Riverside Theatre’s Book Club unites theatre and book lovers through popular fiction/non-fiction books that connect to the work produced on our stages. This season’s book examines America’s historical political upheaval through the lens of one of one of Riverside’s favorite playwrights: Shakespeare. Shakespeare in a Divided America, written by James S. Shapiro, Professor of English and Comparative Literature at Columbia University, and one of our nation’s preeminent Shakespearean scholars, looks at the role Shakespeare’s work played in some of America’s most defining political moments.
Riverside’s Book Club will meet 3 times throughout the winter of our 43rd Season. Your ticket to the book club/lecture series comes with a complimentary beverage at each of our meetings, where you will get a chance to discuss aspects of the text and hear from area scholars and theatre professionals as they speak to the details and themes in the reading. Riverside is also committed to making events accessible to all members of our community. Because of this, we will also have a pay-what-you-can at the door option for each of the dates as well.
Dates & Reading Schedule:
Monday, November 6th 7-9pm
- Introduction, Chapter 1 & Chapter 2 (1833: Miscegenation & 1845: Manifest Destiny)

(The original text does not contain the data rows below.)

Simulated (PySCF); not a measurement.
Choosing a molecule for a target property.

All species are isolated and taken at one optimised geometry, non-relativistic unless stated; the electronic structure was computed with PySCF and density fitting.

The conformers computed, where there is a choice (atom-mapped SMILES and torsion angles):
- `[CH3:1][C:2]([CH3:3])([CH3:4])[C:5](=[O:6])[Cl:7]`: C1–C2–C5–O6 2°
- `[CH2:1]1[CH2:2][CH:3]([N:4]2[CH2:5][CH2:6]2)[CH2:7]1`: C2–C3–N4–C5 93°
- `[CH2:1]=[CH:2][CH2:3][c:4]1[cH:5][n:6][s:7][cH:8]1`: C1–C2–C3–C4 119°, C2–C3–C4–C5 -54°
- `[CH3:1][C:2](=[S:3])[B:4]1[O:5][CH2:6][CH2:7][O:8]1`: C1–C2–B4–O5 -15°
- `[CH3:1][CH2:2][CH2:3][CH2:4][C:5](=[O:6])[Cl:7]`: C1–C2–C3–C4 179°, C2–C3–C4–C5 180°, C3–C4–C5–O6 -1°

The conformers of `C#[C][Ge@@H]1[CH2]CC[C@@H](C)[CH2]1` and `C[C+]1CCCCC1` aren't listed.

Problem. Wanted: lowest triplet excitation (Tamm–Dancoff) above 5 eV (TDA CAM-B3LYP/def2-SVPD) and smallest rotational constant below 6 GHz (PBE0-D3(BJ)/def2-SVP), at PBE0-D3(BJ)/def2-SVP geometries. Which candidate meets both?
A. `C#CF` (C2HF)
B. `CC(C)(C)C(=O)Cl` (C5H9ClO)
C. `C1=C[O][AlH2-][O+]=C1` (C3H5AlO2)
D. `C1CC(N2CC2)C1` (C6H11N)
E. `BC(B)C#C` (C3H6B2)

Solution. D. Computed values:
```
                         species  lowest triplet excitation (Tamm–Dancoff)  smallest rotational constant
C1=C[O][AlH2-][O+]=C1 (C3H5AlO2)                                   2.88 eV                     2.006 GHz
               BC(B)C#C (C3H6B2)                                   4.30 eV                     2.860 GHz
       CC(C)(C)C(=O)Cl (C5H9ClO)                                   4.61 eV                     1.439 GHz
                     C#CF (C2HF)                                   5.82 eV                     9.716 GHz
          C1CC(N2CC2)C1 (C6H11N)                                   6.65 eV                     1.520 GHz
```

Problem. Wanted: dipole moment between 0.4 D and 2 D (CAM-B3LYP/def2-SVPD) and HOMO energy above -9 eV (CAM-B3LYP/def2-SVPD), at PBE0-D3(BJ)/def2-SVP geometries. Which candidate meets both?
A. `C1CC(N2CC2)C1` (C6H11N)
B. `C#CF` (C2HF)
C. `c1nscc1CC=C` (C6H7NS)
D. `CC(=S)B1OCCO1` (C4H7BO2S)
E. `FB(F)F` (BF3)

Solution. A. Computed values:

Monday, December 11th 7-9pm
- Chapter 3, 4, & 5 (1849 Class Warfare, 1865 Assassination, & 1916: Immigration)
Monday, January 22nd 7-9pm
- Chapter 6, 7, Conclusion (1948 Marriage, 1998 Adultery & Same Sex Love, 2017 Left Right)
Get the Book:
Buy The Book: Prairie Lights is offering 10% off the book! We encourage you to buy your book local if you can!
Borrow the Book: Iowa City Public Library and the surrounding public libraries are an excellent option for borrowing a physical or audio copy of the book!
General Evening Schedule:
- Doors/Drinks open for mingle/chat at 7
- Speaker – 7:30-8:15
- Mingle/Discuss/Leave by 9
The Season 43 Book: Shakespeare In A Divided America
More about Shakespeare in a Divided America by The plays of William Shakespeare are rare common ground in the United States. For well over two centuries, Americans of all stripes—presidents and activists, soldiers and writers, conservatives and liberals alike—have turned to Shakespeare’s works to explore the nation’s fault lines. In a narrative arching from Revolutionary times to the present day, leading scholar James Shapiro traces the unparalleled role of Shakespeare’s four-hundred-year-old tragedies and comedies in illuminating the many concerns on which American identity has turned.
From Abraham Lincoln’s and his assassin, John Wilkes Booth’s, competing Shakespeare obsessions to the 2017 controversy over the staging of Julius Caesar in Central Park, in which a Trump-like leader is assassinated, Shakespeare in a Divided America reveals how no writer has been more embraced, more weaponized, or has shed more light on the hot-button issues in our history.